On Leveraging Ego to Better Accept Criticism

This is a guest post from five-years-ago me. 2014 me. Just-turned-thirty and just-starting-to-think-about-race me. She says hi. She’s proud of me, and you, and herself. She sends love.

Me in 2014.

I got way better at taking criticism with a simple little trick. But really. I’ll even tell you what it is.

I’m good at being good. I’m good at doing well, being smart, getting A’s, landing the job, etc. I seek praise and am used to getting it for a job well done. For a long time I was really good at most things I did in part because I was good at avoiding anything I wasn’t good at. On the rare occasions that I received real criticism from people I cared about, I fell apart. I had no practice.

Then here’s the trick: I realized that accepting criticism and growing from it was something I could be good at. I paid attention to what people who did that well were doing and I tried hard to do that. Now, when I hear criticism, I slow down and try to do the things that good-at-accepting-criticism people would do, like listen hard and ask questions and communicate non-violently. I try to figure out what bits of this criticism are things I can get behind and what changes I can make to improve myself in the light of this new information. I try to figure out what my next steps are in making these changes and then I make them. I even try to cultivate gratitude for the teaching my criticizers are offering me.
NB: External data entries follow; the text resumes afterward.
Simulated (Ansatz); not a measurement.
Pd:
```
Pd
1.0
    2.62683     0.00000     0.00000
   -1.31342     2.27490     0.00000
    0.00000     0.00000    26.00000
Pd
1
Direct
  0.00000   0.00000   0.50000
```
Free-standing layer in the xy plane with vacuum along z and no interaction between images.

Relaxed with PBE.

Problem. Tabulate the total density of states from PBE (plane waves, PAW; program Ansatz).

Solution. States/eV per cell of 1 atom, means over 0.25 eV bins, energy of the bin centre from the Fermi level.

And then, because I am not actually a zen master, I let loose the ego-booster in my head that says “Wow, you are *so* good at this! You’re like a criticism-accepting genius! You’re a growth-minded, constantly improving, amazingly perceptive and compassionate and generally awesome person and look now you’re getting even better! I hardly thought it possible. Go you!” I keep this part in my head, obviously, and then I check the ego a bit later, but cultivating an ego-boost for the sheer act of accepting criticism pulls me out of the shame spiral that can sometimes be created by the criticism itself. If I can keep the I’m-so-good-at-listening-to-this-hard-thing ego boost proportional to the hardness of the thing, which is easy to do because it makes sense to me that I deserve more kudos for listening to harder things, then I can try to find a space where I’m not lost in the shame or the superiority, and I can actually listen and try to improve.

It’s not a perfect system, but it’s worked wonders for me. Since I discovered it a few years ago I’ve become *way* better at using criticism to grow, and I’ve even received praise from some of the people close to me who say that my ability to listen well to criticism and actually act on it is one of the things they love about me, which totally feeds the cycle.